- A-Star has closed a $450 million third fund, its largest raise so far
- The venture firm was founded by Eventbrite co-founder Kevin Hartz and former Coatue investor Bennett Siegel
- The fund is focusing on selective seed-stage investments
Early-stage venture capital firm A-Star closed $450 million for its third fund, doubling down on selective startups.
The new fund continues the firm’s core strategy: concentrated seed-stage investing in a small number of companies, with conviction-led ownership targets and a deliberate refusal to compete in the mega-round market that has come to dominate Silicon Valley, including the $15 billion investment vehicle Andreessen Horowitz unveiled earlier this year.
A-Star, also known as A*, was founded by Kevin Hartz, Bennett Siegel and Gautam Gupta, in 2020 in San Francisco. Hartz previously built ticketing platform Eventbrite into one of Silicon Valley’s notable consumer technology businesses, while Siegel brought experience from investment firm Coatue Management. Together, they created A-Star to focus heavily on seed and pre-seed opportunities rather than competing in the increasingly crowded late-stage market.

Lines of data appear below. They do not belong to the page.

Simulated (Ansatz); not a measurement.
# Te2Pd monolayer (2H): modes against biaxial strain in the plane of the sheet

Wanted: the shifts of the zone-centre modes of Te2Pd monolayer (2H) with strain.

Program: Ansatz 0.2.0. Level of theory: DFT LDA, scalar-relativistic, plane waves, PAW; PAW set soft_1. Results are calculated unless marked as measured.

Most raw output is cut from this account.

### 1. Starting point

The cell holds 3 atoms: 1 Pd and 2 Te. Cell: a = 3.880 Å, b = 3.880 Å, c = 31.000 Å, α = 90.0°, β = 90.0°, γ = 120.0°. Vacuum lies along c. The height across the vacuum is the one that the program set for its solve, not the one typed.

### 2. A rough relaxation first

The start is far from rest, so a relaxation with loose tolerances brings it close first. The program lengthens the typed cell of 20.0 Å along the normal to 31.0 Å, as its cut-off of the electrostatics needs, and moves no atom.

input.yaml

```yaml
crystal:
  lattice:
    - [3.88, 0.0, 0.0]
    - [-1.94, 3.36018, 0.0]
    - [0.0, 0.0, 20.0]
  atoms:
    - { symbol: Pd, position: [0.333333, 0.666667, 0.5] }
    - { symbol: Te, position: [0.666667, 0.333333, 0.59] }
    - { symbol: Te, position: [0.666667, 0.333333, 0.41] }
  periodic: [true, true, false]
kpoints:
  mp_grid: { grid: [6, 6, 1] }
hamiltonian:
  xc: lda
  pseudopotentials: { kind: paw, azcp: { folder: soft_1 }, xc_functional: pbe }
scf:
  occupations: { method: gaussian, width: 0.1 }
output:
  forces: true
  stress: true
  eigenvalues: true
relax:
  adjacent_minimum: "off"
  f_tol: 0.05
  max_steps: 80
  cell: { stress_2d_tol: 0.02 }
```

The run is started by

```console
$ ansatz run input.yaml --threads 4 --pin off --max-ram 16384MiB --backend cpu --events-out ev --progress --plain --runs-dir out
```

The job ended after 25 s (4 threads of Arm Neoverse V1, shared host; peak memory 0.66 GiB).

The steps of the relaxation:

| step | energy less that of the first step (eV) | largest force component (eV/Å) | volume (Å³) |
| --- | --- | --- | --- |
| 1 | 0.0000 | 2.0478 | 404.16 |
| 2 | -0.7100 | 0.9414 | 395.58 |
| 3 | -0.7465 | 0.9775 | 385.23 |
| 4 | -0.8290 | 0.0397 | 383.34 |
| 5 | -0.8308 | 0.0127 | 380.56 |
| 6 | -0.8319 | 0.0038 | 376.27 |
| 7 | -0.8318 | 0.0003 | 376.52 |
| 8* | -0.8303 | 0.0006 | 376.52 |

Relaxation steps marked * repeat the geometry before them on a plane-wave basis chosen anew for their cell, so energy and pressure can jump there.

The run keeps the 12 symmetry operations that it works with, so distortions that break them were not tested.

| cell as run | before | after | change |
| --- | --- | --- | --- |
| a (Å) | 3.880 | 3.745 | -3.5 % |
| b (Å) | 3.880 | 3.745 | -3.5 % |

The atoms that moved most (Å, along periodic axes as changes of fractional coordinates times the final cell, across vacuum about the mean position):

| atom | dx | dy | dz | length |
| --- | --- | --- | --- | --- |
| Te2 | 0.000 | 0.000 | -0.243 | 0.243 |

The firm’s core investment strategy centres on concentrated early-stage backing. A-Star invests in roughly 30 to 40 startups per fund, writing cheques between $3 million and $5 million while targeting ownership stakes of at least 10%. Once it reaches that threshold in a company, the firm avoids investing in direct competitors.
Hartz believes early-stage investing works best through careful selection rather than continuously participating in every funding round until a company reaches the public markets.
A-Star’s portfolio reflects its focus on backing category-defining technology companies early. The firm has invested in major names, including Airbnb, DoorDash, Notion, Ramp, Pinterest, and Palantir Technologies. More recent bets include startups such as Krea, Mercor, Paraform, and Decagon, highlighting A-Star’s growing interest in enterprise software, automation, and next-generation digital infrastructure.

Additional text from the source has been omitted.